Rewilding and farmland: conservation imperative or elite environmentalism?
Conservation charities are buying agricultural land for rewilding projects across the UK. Supporters see a biodiversity emergency demanding bold action. Critics see rural communities displaced by wealthy organisations pursuing a vision of nature that excludes the people who live in it.
The debate in brief
Conservation charities and private landowners are acquiring agricultural land across the UK to pursue rewilding -- the large-scale restoration of natural processes, allowing ecosystems to recover with minimal human intervention. The RSPB, Wildlife Trusts, National Trust, Rewilding Britain, and private estates such as Knepp in West Sussex have become prominent advocates and practitioners. England alone has lost 97% of its wildflower meadows since the 1930s, and the State of Nature reports have documented severe, ongoing declines in species abundance. The environmental case is urgent. But rewilding is also a land-use decision, and land-use decisions create winners and losers. When a charity buys a hill farm and removes the sheep, the ecological outcome may be positive. The economic and social consequences for the farming family, the local school, the village shop, and the community that depended on that farm are another matter entirely.
Quick takeaways
| Question | Answer |
|---|---|
| What is rewilding? | The large-scale restoration of natural processes -- reintroducing species, allowing natural regeneration of vegetation, reducing or removing livestock grazing, and restoring hydrology. It differs from traditional conservation by emphasising self-sustaining ecosystems rather than managed habitats. |
| How much land is involved? | Rewilding Britain's goal is to see rewilding across 30% of Britain's land and sea by 2030 -- around 17 million acres. Currently, active rewilding projects cover a much smaller area, though the trajectory is upward. |
| Which charities are involved? | The RSPB manages over 160,000 hectares of nature reserves. The Wildlife Trusts collectively manage around 112,000 hectares. The National Trust owns 250,000 hectares. Rewilding Britain, Trees for Life, and the Woodland Trust are also significant. Private estates such as Knepp and Highlands Rewilding add to the total. |
| What is the economic concern? | That rewilding removes productive farmland, eliminates tenant farming positions, reduces local employment, and concentrates land ownership in the hands of wealthy organisations or individuals pursuing environmental objectives. |
| Is there government support for rewilding? | The Environmental Land Management scheme (ELM) in England, including the Landscape Recovery component, provides public money for large-scale habitat restoration. Scotland and Wales have their own agri-environment programmes with rewilding-compatible elements. |
| What about food security? | Critics argue that taking farmland out of production during a period of food price inflation and supply chain disruption is irresponsible. Supporters counter that much rewilded land is marginal for food production and that nature restoration underpins long-term agricultural sustainability. |
The arguments
The biodiversity imperative
The UK is one of the most nature-depleted countries in the world. The State of Nature 2023 report, compiled by more than 60 conservation organisations, found that 16% of species are threatened with extinction from Great Britain and that species abundance has fallen by an average of 19% since systematic monitoring began in 1970. Hedgehog numbers have halved since 2000. Farmland bird populations have declined by 62% since 1970. River water quality has deteriorated, with only 14% of English rivers classified as in good ecological condition.

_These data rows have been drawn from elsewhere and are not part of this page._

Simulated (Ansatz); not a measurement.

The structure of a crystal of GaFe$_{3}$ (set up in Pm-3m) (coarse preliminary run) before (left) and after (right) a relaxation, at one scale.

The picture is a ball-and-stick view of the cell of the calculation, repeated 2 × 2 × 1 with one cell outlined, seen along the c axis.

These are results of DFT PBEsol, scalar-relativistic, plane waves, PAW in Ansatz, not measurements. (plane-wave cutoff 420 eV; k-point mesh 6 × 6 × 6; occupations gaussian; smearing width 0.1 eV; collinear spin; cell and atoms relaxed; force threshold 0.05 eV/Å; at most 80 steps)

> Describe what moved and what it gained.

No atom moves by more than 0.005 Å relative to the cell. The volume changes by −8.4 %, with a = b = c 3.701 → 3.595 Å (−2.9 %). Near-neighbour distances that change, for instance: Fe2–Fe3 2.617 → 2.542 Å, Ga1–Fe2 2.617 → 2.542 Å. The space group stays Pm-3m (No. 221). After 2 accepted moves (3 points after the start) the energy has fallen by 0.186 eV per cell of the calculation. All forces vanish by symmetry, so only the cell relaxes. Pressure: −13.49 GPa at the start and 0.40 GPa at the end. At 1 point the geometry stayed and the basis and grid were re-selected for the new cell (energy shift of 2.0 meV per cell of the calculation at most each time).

Against this backdrop, conservation charities argue that rewilding is not a luxury but a necessity. Natural England's evidence base shows that well-managed rewilding projects deliver measurable outcomes: increased species diversity, improved water quality through natural flood management, carbon sequestration in restored peatlands and woodlands, and reduced soil erosion. The Knepp Estate in West Sussex, which began the transition from intensive farming to a rewilding project in 2001, has recorded extraordinary recoveries in species including turtle doves, nightingales, and purple emperor butterflies -- all species in severe national decline.
The Wildlife Trusts' "30 by 30" campaign aligns with the UK government's commitment under the Kunming-Montreal Global Biodiversity Framework to protect 30% of land and sea for nature by 2030. Meeting this target is not achievable through existing protected areas alone. It requires significant expansion of land managed primarily for nature, which means converting some agricultural land.
The rural displacement critique
The counter-argument is not anti-conservation. It is about process, power, and who bears the cost. The Tenant Farmers Association and the National Farmers' Union have raised persistent concerns that rewilding projects eliminate tenancies, remove agricultural employment, and hollow out rural communities that are already fragile. When a conservation charity purchases a farm, the shepherd, the stockman, and the contractor lose their livelihoods. The feed merchant, the livestock market, and the agricultural supplier lose custom. The village loses a family.
Professor Michael Winter at the University of Exeter has written extensively on land-use tensions, noting that rewilding is disproportionately advocated by urban-based organisations and supported by urban donors whose own livelihoods are not affected by the changes they fund. The sociologist Neal Lawson has described a "green enclosure" dynamic in which wealthy environmental organisations effectively remove land from productive rural use in ways that mirror the historical enclosures of common land. Rewilding Britain and others have been accused of pursuing a romantic vision of wilderness that has no place for working landscapes or the people who manage them.
In Scotland, the purchase of highland estates by conservation organisations and wealthy individuals has drawn particular criticism. Highlands Rewilding, a company founded by Jeremy Leggett which purchased the Bunloit estate near Loch Ness, attracted both support and suspicion -- support for its regenerative ambitions, suspicion that it represented a new form of highland clearance dressed in ecological language.
The middle ground: rewilding with people
A growing body of practice suggests that the binary of rewilding versus farming is false. The "wilding" approach at Knepp includes extensive grazing by free-roaming cattle and pigs, making it a form of low-intensity agriculture as much as a wilderness project. The Wildlife Trusts have emphasised that their vision of nature recovery includes working with farmers, not replacing them. The RSPB's Hope Farm in Cambridgeshire is specifically designed to demonstrate that profitable farming and biodiversity recovery can coexist.
The Environmental Land Management scheme's Landscape Recovery component offers public money for large-scale habitat restoration projects that can include working farms. Regenerative agriculture -- farming practices that improve soil health, increase biodiversity, and sequester carbon while maintaining food production -- is increasingly presented as complementary to rewilding rather than opposed to it. The challenge is whether this middle ground can operate at the scale the biodiversity crisis demands.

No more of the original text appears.